There’s nothing very new about a Facebook feature that allows you to download all your data from the platform.
But it’s had intense attention since revelations this month that tens of millions of profiles were harvested in 2016 by Cambridge Analytica, a London-based voter profiling company, before the U.S. election.
Users of some Android devices were startled to find that Facebook had a complete record of all of their phone calls — when, to whom, and how long.
So, what does Facebook know about you? The process of finding out is simple enough:
Click on Settings (upper right-hand corner)
There may be a delay.
The folder may be big once you unzip it — mine weighed in at 224 megabytes, with over 3,300 files in 239 folders — so it may be best not to try this on your phone.

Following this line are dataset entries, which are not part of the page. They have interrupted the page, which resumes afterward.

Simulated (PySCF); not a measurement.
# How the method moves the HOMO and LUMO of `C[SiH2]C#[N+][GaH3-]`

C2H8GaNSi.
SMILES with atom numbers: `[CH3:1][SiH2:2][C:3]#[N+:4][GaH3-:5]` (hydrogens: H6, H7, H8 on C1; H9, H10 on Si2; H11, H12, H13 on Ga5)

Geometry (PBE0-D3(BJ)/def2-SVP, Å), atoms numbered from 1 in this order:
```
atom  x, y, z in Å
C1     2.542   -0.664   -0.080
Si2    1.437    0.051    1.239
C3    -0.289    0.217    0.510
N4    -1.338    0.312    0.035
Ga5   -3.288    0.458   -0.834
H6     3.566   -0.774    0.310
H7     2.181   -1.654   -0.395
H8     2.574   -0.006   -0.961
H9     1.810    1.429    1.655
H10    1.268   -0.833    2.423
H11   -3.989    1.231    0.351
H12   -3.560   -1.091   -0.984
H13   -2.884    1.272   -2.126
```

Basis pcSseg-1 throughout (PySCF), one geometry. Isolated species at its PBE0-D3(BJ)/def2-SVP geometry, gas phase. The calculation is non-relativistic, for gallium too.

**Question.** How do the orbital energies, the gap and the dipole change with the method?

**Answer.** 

What arrived was all the photos and videos I’ve uploaded since I joined the platform in May of 2007, as well as all my messages and status updates.
It also included a long list of ad topics that advertisers could use to target me. Mine are very, very random, including fiddlehead ferns (Who sells fiddlehead ferns through Facebook ads? How would you even do this?) Lexus (no), Magdalena, New Mexico (why?) and the Green Bay Packers (definitely not). So if somebody has been trying to invade my privacy to target ads, they’ve been doing a terrible job.
Facebook also knows every time you’ve logged on, ever, using what device, and from what IP address.
WATCH: Facebook has promised to “do better” in several newspaper advertisements taken out on Monday, but failed to mention the firm Cambridge Analytica by name in them.
There was also a complete list of friends – current friends, ex-friends, declined would-be friends, but not as far as I can tell people who declined or ignored my own friend requests or quietly dropped me as a friend. Perhaps this is just as well.
The bulk of my data was over 3,000 photos — of our kids, of vacations, of long-gone canoe trips.
Losing access to this kind of material is a major reason people cite for not wanting to delete their Facebook accounts.
“The online memory lane … might be the hardest one for many Facebook users,” a recent Quartz story pointed out. “The platform has been a repository of memories for more than a decade.”
Downloading your Facebook data lets you delete your Facebook account — if that’s what you want to do — while also safeguarding a copy of all the photos and videos you’ve uploaded over the years, and the associated text — photo captions, for example.
It also lets you keep a complete list of Facebook friends, something else you won’t have access to as an ex-user.
Even if you’re not thinking of quitting the platform, it’s a good idea to download your data anyway, if you’d regret losing access to material you’ve uploaded.
Your material on Facebook (or on any other cloud) is vulnerable. Facebook could decide that hosting older photos is a cost centre, for example, or your data could become inaccessible for any number of reasons beyond your ability to control or predict.
Images securely stored on a computer you control, on the other hand, are as safe as digital information is ever likely to be.